When we analyze data , we can observe several variables that may contain mutual information. For an example , There can be a binary variable such as Y=Have you ever smoke ? And then there will be a follow up question such that (in this case it is a continuous variable) How old when you first smoke ?
For the variable X=that measures How old when you first smoke ? ,
$X_1$= {$x_1$=0 ; if never smoke, $x_1$=1 ; if smoke }
$X_2$ = {$x_2$=0 ; if $x_1$=0 $x_2$ >=0 ; if $x_1$=1 }
So the distribution of $X_2$ will be like this :
That means it contain several zeros since it is depends on the previous question ($X_1$)
One way to deal with this type of problem is calculate the age of first smoke ($X_2$) only for users. (i.e eliminating zeros) . Then the drawback is that it will reduce the sample size with respect to $X_2$ variable.

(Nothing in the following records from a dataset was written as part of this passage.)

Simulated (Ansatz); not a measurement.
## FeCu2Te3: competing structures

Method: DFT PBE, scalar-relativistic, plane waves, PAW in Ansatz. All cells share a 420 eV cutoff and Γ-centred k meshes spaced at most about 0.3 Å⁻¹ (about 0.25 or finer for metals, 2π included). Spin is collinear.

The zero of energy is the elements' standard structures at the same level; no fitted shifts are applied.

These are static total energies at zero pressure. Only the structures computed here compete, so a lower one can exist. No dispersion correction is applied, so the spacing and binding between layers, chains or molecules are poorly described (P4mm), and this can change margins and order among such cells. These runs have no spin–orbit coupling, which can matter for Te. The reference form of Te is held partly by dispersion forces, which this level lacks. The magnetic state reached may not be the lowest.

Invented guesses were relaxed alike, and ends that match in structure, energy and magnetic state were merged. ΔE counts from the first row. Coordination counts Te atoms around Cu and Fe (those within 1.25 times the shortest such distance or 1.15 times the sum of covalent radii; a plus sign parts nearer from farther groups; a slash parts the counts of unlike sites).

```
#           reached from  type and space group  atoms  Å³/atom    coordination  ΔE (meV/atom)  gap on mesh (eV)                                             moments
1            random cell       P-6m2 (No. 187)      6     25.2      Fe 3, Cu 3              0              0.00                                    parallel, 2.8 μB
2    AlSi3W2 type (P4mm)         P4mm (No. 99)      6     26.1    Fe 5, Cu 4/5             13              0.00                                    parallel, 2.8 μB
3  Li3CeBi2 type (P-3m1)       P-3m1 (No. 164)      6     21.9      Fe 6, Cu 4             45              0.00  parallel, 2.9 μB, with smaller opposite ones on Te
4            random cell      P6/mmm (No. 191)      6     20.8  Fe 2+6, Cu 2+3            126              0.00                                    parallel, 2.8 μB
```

Another way to model $X_2$ is convert it to a categorical variable. For an example someone can do like this:
$X_2 categorized$ ={"Never Smoke" ; $X_2$=0 , "Young" ; 0< $X_2$ <=15 , "Middle" ; 15< $X_2$ <=20 , "old" ; $X_2$>20}
But Is there way to Model X by preserving the continuous nature using a mixture distribution ? Mixture distribution in the sense that ,this may be something like the product of $X_2$ and $X_1$. However I am not sure how to do this .
Since in this case $X_1$ is binary , taking the product of $X_2$ and $X_1$ seems to make sense. But I am not sure how this will work in general , i.e when $X_1$ has more than 2 categories.
Any help would be great